Bharat Petroleum Corporation (BPCL), India's second largest state-owned fuel retailer, is planning to set up a petrochemical plant at its 12 million tonne per annum Mumbai refinery at a cost of Rs 6,877 crore.
The Petrochemical Residue Fluidized Catalytic Cracking (PRFCC) project is part of a larger plan by the Oil Marketing Company to expand its petrochemicals portfolio.
The complex is expected to maximize Propylene production which is used as feed stock for producing Polypropylene. Polypropylene is a polymer used in industrial applications including packaging, plastics, textiles, living hinges and the automobile industry.
“BPCL intends to diversify into Petrochemical products with major focus on Ethylene or Propylene-based petrochemical products to further improve refinery profitability," the company said in an application to the environment ministry seeking clearance for setting up the project.
It added that a recent study has recommended setting up the PRFCC complex with the intent of maximizing Polymer Grade Propylene production which will feed a Polypropylene complex being planned at Rasayani, 50 Kilometer from the Mumbai Refinery.
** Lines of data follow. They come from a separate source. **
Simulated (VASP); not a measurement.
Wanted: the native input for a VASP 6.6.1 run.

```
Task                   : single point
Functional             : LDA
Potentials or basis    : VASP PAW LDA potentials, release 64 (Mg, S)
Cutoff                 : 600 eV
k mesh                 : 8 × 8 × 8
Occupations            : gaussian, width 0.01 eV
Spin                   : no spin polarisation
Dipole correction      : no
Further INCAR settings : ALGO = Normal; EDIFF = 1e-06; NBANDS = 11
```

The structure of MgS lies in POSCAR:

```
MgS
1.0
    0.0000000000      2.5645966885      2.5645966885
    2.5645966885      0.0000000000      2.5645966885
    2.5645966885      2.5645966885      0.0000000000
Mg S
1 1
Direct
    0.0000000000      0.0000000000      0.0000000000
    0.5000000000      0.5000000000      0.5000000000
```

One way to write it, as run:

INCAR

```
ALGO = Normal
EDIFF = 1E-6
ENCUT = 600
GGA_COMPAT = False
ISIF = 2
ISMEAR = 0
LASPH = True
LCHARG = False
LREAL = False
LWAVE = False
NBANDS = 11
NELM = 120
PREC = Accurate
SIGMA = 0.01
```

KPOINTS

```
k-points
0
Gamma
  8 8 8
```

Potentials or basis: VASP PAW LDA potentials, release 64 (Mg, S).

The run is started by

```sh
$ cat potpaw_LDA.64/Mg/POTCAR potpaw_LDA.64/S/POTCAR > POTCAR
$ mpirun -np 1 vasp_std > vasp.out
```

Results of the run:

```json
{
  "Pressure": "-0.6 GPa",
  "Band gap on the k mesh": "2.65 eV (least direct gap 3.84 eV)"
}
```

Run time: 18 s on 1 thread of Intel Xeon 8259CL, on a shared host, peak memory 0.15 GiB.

BPCL said the PRFCC project is part of the modernization plan of the Mumbai refinery and it will replace the refinery’s vintage Catalytic Cracking Unit (CCU) commissioned in 1955 and the Fluidized Catalytic Cracking Unit (FCCU) commissioned in 1985.
PRFCC will convert a mix feed of heavy, viscous Vacuum Residue (VR), Vacuum Gasoil (VGO) and Unconverted Cycle Oil (UCO) into Propylene, Ethylene, High Octane Gasoline, Light Cycle Oil and Slurry Oil.
The project is expected to be completed in 36 months from the date of the grant of environment clearance.